By Peter Schiff, December 2
If you’ve spent enough time in the gold community, you might be under the impression that the most imminent threat to the average American isn’t terrorism or unemployment, but rather gold confiscation. Starting with the fact that FDR confiscated gold during the last Great Depression, and continuing to the quite accurate forecast that we are headed into an even Greater Depression, unscrupulous coin dealers have been pushing investors to buy expensive “numismatic” or “collectible” coins that they claim would be protected from government seizure. The only problems are that the original motive for confiscation no longer applies and the “protection” offered by major coin dealers wouldn’t actually help you keep your gold.
The tyrant’s order
In 1933, President Roosevelt issued Executive Order 6102, prohibiting the private holding of gold and requiring US citizens to turn over their gold bullion or face a $10,000 fine ($167,700 in today’s dollars) or 10 years imprisonment.
For private citizens, the order listed the following exemption:
Gold coin and gold certificates in an amount not exceeding in the aggregate $100 [about 5 troy ounces at that time] belonging to any one person; and gold coins having a recognized special value to collectors of rare and unusual coins.
Seizing on this “rare and unusual” language, many coin dealers try to convince unsuspecting customers that regular bullion coins are not safe, and that it is worthwhile to pay extra for “numismatic” or “collectible” coins that would be exempt from a Roosevelt-style confiscation.
Call the mythbusters
The reality is that almost all coins sold as “numismatic” or “collectible” by our competitors are really quite ordinary coins sold at high mark-ups to make these dealers extra profits. If we were in 1933, these coins would absolutely not fall under the definition of “rare and unusual.”

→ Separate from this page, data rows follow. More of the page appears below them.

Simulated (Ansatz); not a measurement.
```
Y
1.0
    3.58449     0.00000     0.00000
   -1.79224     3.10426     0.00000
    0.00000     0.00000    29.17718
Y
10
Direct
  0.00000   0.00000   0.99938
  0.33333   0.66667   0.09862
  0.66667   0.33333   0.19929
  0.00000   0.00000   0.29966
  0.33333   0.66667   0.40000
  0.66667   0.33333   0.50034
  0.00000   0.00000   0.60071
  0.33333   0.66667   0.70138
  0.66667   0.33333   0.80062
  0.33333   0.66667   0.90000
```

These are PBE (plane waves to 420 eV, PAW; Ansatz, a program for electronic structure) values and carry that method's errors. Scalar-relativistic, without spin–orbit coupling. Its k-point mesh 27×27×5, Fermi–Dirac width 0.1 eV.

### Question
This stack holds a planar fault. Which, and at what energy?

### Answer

True numismatics are extremely rare or one-of-a-kind coins that collectors purchase for their historical and aesthetic qualities. These coins might retail for $100,000, while only containing $1,400 worth of gold. Most dealers charge a huge premium, so the coin may have to appreciate 30-50% before the buyer can even hope to make a profit. It is a speculative endeavor, and one that is likely to get even riskier as the US descends further into economic depression.
True numismatic coins, like pieces of high art, do well in good times, when people are getting richer and adding to their collections. In bad times, collectors are forced to sell because they need cash. With many collectors in the same boat, prices plunge. Even if the value of the gold in the coin rises, the gold content is only a small fraction of the coin’s value. Since premiums are contracting, the value of the coin falls. So, if you are buying gold due to fear of an economic collapse, you should buy bullion, not numismatics.
Why was gold confiscated?
In 1933, when Roosevelt issued his infamous order, the United States was still on a gold standard, meaning every 20.67 paper dollars could have been “redeemed by the bearer on demand” for a troy ounce of gold. Since Roosevelt had many public works projects to finance and also may have wanted to quietly lower real wages to drive employment, he confiscated gold and then devalued the exchange rate to $35/oz (at this point, the only people who could “exchange” were foreign governments). Thus, Americans instantly saw a 40% drop in value for the dollars they held, and the government’s profit was sequestered in something called the Exchange Stabilization Fund, which could be used by the President at whim without Congressional approval. Pretty nifty trick, huh?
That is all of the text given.